So earlier last year, I set the stage for a comicing disaster of operatic proportions, and I have no intention of leaving you folks hanging. Let’s get on with it!

“REALAWORLD CHAPTER 1: THE MYSTERIOUS DAZE OF NIGHT”

We can already tell from the title that this is gonna be a good one. Let’s take a look at the cover, shall we?
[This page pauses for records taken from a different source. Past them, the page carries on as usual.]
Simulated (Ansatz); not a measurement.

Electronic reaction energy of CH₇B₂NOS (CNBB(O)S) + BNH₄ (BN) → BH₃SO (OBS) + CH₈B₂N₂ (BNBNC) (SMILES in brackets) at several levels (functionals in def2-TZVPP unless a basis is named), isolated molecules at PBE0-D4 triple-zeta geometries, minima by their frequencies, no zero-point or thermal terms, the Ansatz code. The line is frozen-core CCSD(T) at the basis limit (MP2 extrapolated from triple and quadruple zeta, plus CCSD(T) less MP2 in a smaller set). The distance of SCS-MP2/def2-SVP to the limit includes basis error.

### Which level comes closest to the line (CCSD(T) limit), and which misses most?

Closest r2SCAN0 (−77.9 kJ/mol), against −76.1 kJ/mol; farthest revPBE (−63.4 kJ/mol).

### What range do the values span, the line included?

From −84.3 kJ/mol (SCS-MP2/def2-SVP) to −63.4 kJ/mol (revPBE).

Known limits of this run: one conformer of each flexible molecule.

A more accurate depiction of the suffering within this book would be to have NiGHTS pinned to a cross. Let me just say, I think this is actually a pretty good cover (once again supplied by Spaz), EXCEPT for that AWFUL CG coloring. I don’t know why but that shit was rampant on Sonic comics around this time, as if there was an editorial mandate on taking decent cover compositions and running then through some CG mud. Or perhaps it was intentional on the artist’s part?? The use of bright, garish colors is not unlike that of the poison dart frog or the common hornet, trying to warn us of the grim realities that await us should we wander too close. Whatever the case, those warnings were not heeded, and I paid dearly as a result.

And now, so shall you.


Let’s not dwell on the mundane bits for too long: the comic opens up with our heroes Elliot and Claire getting ready for their HOT DATE with one another, and apparently they decide to whip into full-blown exposition of what happened in NiGHTS 1-3 in what I hope is their attempt to alleviate pre-date jitters. I refuse to post the rest of this spread because it’s most shots of feet and it’s too early for dumb shit like that.


BUT IT WAS ALL A DREAM…..man, what did those crazy kids eat???

Oh silly me it was the prank of Reala, the evil dream jester that also feels the urge to narrate his lil heart out.

For those who give a damn about a recap: NiGHTS kills Wizeman in the first 3 issues of the comic and almost dies in the process. Claire and Elliot saves NiGHTS’ life and somehow it transports him from the dream world to the real world.

Now I showed these pages in full for two reasons; first off, there are still coherent backgrounds present. Secondly, the art is still recognizable as Spaz, though you can start to see the bits of Sam Maxwell leaking through—mostly in the form of those awful bits of oil slick shading, and half-assed, inconsistent details like Wizeman’s hand on that Reala page. Sadly, these 3 pages are about the only decent stuff you’ll see—from here, Maxwell’s taint sets in quickly.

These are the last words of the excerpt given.